Watching “Shoshana,” an appreciation grew for Michael Winterbottom as a man out of time, a director who seemed like cinema’s future upon first breaking onto the scene in 1990s with such provocations as an unsparing adaptation of Thomas Hardy’s “Jude” and films such as “Welcome to Sarajevo” and “Wonderland” that seized upon the immediacy of digital video at the turn of the century, and while that still holds true, his later career turn as a craftsman of William Wyler-esque versatility, remaining attuned to contemporary global issues in the packaging of old fashioned genre exercises, has been fascinating to watch and seemingly the best of all worlds when bringing new experiences to the screen with all the experience he already has.

One might worry that he’s attempting to take on too much in the opening moments of “Shoshana,” attempting to pack the tortured history of Palestine into narration over its title sequence. However, Winterbottom shows his wisdom in employing the dulcet voice of its title character (Irina Starshenbaum) to impart a legacy of occupation from the Ottoman Empire to the 1930s where the British hold control over the country, but with an influx of Jewish immigrants arriving in the run-up to World War II and tensions developing between the preexisting Arab population, it all seems up for grabs. Rival factions develop amongst the Jews about how best to co-exist, with the more defense-minded Haganah quietly beginning to arm themselves after long hoping to find a nonviolent resolution as their more militant counterparts the Irgun begin finding more support for once fringe beliefs and the fight has played out within Shoshana’s own family as the respected daughter of a late Zionist leader who has embraced the Haganah while her brother drifts more towards the Irgun.

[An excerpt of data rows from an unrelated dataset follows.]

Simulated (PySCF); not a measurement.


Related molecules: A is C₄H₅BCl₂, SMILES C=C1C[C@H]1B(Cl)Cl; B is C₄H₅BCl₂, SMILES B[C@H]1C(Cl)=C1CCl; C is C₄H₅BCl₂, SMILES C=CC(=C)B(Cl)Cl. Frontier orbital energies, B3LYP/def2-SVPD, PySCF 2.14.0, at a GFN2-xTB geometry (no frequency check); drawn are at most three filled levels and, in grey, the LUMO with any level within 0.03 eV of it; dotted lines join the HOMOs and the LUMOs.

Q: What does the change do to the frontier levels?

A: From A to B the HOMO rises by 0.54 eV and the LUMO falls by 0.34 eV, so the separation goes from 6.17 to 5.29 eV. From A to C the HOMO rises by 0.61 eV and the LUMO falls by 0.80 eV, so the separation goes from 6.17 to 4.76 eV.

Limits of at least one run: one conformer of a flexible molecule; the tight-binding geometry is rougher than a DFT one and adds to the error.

However, the film takes greater interest in another tie that Shoshana has — to Thomas Wilkin (Douglas Booth), a British officer who’s taken quite a liking to Tel Aviv and to her since being dispatched to police the area. While they take baby steps in making their relationship public, Wilkin has another partner foisted upon him professionally in Geoffrey Morton (Henry Melling), recently arrived from the contentious territory of Jenin and less invested in keeping the peace than asserting authority, a task he believes will be made easier by loosening up on the Irgun and its persuasive leader Avraham Stern (Aura Alby) and more tightly monitoring the Haganah. It’s largely left to history to know what a disastrous decision this was for the future of Palestine, but “Shoshana” can be enjoyed first as a crackling thriller when Morton’s vilification of the Haganah puts Wilkin’s relationship with Shoshana in jeopardy as extremism starts to take root on both sides and then understood more broadly as an unfortunately timeless tale of how foreign intervention can often lead to chaos for its native residents.

Although the feeling of inevitability around the tragedy unfolding is hard to stomach, it is quite easy to be absorbed in as if “Shoshana” were a drama actually made in the era it takes place in with top-notch production design from Sergio Tribastone, dynamic camerawork from Giles Nuttgens and in the film’s one anachronistic touch, a pleasing mix of composer David Holmes’ propulsive techno predilections with more classical standards. It certainly isn’t the only way in which “Shoshana” feels like it’s modern when Winterbottom and co-writers Laurence Coriat and Paul Viragh present a situation where looking back with a clear-eyed perspective on a struggle to decide upon the right way forward comes across as a startlingly prescient contemplation of where we are now.

“Shoshana” does not yet have U.S. distribution. It will next screen at the BFI London Film Festival on October 7th at the BFI Southbank, NFT 1 at 8:30 pm and October 10th at the ICA, Screen 1 at 3:15 pm.